Mention his name to physics students at Cal Tech [sic] today and watch their eyes light up: “One of the reasons it was easier to become a physicist was because he was so exciting and he wasn’t the typical, you know, nerd who doesn’t say anything,” said Cal Tech [sic] senior Dave Bacon.
One of the other students interviewed (and the smartest physicist in my class) attempted to get in a great double entendre involving Feynman’s “little red book” into his interview, but alas either CNN caught onto him, or they just didn’t like the quote.
The site uses silverlight: a compatibility list for browsers/os is here http://en.wikipedia.org/wiki/Microsoft_Silverlight#Compatibility
I don’t know if he is comparable to Feynman, but I found Walter Lewin’s lecture from MIT to be really good and enjoyable too. He really makes you think.
Terry Tao provides YouTube links at his blog.
Terry Tao is some much better than me in so many ways 🙂
Unfortunately, you need a Microsoft computer to read them. All things considered, it’s cheaper to buy dead-tree versions.
I can’t find a reference to the textbooks on the site, but the video works fine on my MacBook (which I guess is not a “Microsoft computer”).
I can’t get that far — it just insists I need to replace my browser.
Not surprisingly, it’s as above: dead trees are cheaper than buying a retail copy of MSWindows.
You don’t need windows. Sorry it wont run on your TRS-80 :p
> Not surprisingly, it’s as above: dead trees are cheaper than buying a retail copy of MSWindows.
Instead or repeating that you can’t make it work, it would be more helpful if you described your system set-up.
It does not work on GNU/Linux at present. It may soon work with Moonlight a “free” version of Silverlight. But many people in the Free software camp believe that MONO and related projects (Including Silverlight) are just doing MS job for them and will further increase their control of the market. People should support open standards.
Kubuntu 8.04 desktop 32-bit; Firefox 3.0.11; Konqueror 3.5.10
Bottom line, though, is that the only support for that site is from Microsoft, either for MSWindows or by way of the Microsoft implementation for MacOSX.

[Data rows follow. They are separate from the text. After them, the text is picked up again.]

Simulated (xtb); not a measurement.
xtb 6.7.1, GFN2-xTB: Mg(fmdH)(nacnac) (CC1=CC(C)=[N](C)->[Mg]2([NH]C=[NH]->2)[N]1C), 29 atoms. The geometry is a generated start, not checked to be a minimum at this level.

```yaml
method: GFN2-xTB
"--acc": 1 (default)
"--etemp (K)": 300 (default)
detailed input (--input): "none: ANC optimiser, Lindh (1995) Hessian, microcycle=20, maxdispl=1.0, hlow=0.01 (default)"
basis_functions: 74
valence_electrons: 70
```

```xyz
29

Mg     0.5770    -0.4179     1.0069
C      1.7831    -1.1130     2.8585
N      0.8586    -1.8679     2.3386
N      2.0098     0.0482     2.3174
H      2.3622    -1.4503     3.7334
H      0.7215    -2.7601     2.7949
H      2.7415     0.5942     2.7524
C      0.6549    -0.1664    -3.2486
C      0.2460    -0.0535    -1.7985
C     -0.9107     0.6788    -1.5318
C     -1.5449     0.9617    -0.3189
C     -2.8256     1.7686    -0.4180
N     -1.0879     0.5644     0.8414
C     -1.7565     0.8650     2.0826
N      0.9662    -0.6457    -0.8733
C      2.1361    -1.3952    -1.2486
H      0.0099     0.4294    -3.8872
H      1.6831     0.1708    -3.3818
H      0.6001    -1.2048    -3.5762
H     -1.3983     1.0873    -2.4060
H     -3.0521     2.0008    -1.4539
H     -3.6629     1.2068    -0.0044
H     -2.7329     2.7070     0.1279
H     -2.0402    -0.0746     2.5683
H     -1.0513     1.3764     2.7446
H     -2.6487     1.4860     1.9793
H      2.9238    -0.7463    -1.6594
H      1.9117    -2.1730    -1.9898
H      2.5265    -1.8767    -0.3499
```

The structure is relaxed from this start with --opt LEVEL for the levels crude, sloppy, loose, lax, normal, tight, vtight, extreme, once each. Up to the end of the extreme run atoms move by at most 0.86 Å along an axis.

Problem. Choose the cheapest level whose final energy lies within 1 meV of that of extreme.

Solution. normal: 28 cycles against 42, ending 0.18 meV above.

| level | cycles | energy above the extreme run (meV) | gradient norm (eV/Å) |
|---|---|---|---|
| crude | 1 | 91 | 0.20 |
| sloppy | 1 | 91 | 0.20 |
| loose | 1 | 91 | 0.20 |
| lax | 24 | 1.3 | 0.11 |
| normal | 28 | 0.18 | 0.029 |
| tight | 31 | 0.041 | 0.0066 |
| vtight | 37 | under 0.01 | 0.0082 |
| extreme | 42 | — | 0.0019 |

The Vega Science Trust has also 4 Feynman lectures available to stream:
http://www.vega.org.uk/video/subseries/8
I checked around and was surprised at how many errors/typos were in the original set of Feynman lectures. There’s a whole mini-industry built around correcting them, and some are even debatable! I’d like to get a fully “corrected” set some day. I love reading them, it is so unlike reading and trying to parse almost anyone else’s physics books (but I do get a similar experience from Roger Penrose’s material.)
I checked around and was surprised at how many errors/typos were in the original set of Feynman lectures. There’s a whole mini-industry built around correcting them, and some are even debatable! I’d like to get a fully “corrected” set some day. I love reading them, it is so unlike reading and trying to parse almost anyone else’s physics books (but I do get a similar experience from Roger Penrose’s material.)
At UA Fairbanks, we were lucky enough to have Feynman come twice, and both times he addressed some physics classes, and both times I was lucky enough to be in those classes.
I also attended public talks he gave then.
His ability to communicate physics never deserted him.
I agree about penrose, neil.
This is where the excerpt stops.